Sometimes you don't know you're watching a great movie until it's over.  Sometimes it hits you midway through.  And sometimes you know within the first few minutes.  The Social Network definitely fits into this last category.  Before the Columbia Pictures logo is even gone, the movie is off and running with screenwriter Aaron Sorkin's hyper-intelligent, rapid-fire dialogue.  In fact, in recounting the origin tale of Facebook, Sorkin and director David Fincher rely heavily on the spoken word.  The movie is almost wall-to-wall dialogue, generating suspense even when the conclusion is foregone.  Throughout,The Social Network is an utterly compelling human drama.  Even if you're not on Facebook or couldn't care less about it, this movie demands your attention and is a must-see. 
Jesse Eisenberg plays Facebook mastermind and co-founder Mark Zuckerberg.  He is fantastic in the role, shedding many of his more likeable tics to play Zuckerberg as a laser-focused, super smart asshole whom you just can't hate.  Most of the movie deals with the fall-out of Facebook's creation, and who reaps the benefits of its $25 billion empire.  In one corner, you've got Zuckerberg.  In another, you've got the Winkelvoss twins (in an amazing trick of visual wizardry, both played by Armie Hammer), Harvard students and Olympic rowers who claim that Zuckerberg stole their idea.  Then there's Eduardo Saverin,(Andrew Garfield, the new Spider-Man), Zuckerberg's best friend - who gets screwed out of a 34% share in the company.  Saverin is the moral conscience of the movie - rendered all the more apparent when Napster founder Sean Parker (a very good Justin Timberlake) enters the scene and complicates matters.  
Everything moves at a quick clip, jumping back and forth between Harvard University in 2003 and depositions among all the key players a few years later.  There is not one dull scene or second wasted - Sorkin and Fincher pack the movie with so much detail and nuance that you could watch it ten times in a row and still find something new.  From the opening break-up scene between Zuckerberg and Erica Albright (Rooney Mara) - which proves a master-class in Screenwriting 101 - to the club scene where Zuckerberg and Parker's exchange is nearly drowned out by the throbbing music, it's just one memorable moment after another.
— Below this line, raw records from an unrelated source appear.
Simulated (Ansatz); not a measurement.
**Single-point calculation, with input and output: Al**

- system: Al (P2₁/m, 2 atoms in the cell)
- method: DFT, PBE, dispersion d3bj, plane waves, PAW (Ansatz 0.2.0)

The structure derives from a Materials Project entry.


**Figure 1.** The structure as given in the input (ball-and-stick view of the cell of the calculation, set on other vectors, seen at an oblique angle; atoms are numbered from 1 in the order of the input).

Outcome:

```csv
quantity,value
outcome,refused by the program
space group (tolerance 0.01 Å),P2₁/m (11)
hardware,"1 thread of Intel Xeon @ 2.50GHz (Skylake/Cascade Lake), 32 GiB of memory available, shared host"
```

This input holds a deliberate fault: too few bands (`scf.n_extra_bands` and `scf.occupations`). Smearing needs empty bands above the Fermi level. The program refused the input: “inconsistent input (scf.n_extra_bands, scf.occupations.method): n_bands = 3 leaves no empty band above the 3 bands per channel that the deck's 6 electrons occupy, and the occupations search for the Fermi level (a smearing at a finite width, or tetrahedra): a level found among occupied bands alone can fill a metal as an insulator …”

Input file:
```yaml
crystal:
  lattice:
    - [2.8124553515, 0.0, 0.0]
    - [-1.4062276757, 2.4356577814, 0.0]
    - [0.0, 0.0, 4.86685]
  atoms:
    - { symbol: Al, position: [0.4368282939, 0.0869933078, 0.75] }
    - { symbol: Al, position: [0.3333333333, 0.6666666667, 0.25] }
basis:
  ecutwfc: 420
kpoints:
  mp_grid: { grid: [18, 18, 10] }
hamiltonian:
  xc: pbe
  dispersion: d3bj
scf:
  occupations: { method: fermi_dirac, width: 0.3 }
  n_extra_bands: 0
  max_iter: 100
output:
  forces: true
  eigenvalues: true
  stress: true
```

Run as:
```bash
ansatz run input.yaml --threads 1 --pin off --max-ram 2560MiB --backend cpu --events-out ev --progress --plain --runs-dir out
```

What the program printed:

The production quality of the entire film makes this Best Picture-worthy.  The acting is fantastic (both Eisenberg and Garfield should nab nominations for Actor and Supporting Actor, respectively), the music by Nine Inch Nails' Trent Reznor and Atticus Ross is unique and original - one of the best movie scores in recent memory.  The editing is flawless - seamlessly jumping back and forth in time without ever losing the audience or the built-up momentum.  Even Fincher, one of movies' greatest visual stylists takes a backseat to Sorkin's script.  To his credit, Fincher wisely keeps the movie taut and focused on the story iteself- and only really shows off behind the camera during a rowing scene in England.  As for Sorkin, he's all but guaranteed the Best Adapted Screenplay Oscar come February.  
Audiences are going to be hearing a lot about The Social Network in the weeks, months, and even years ahead.  It is an "essential" movie in every sense of the word, and a movie that both brilliantly dramatizes the Internet movement of the last decade and hints at where we're headed in the near future.  Time to click that "Like" button.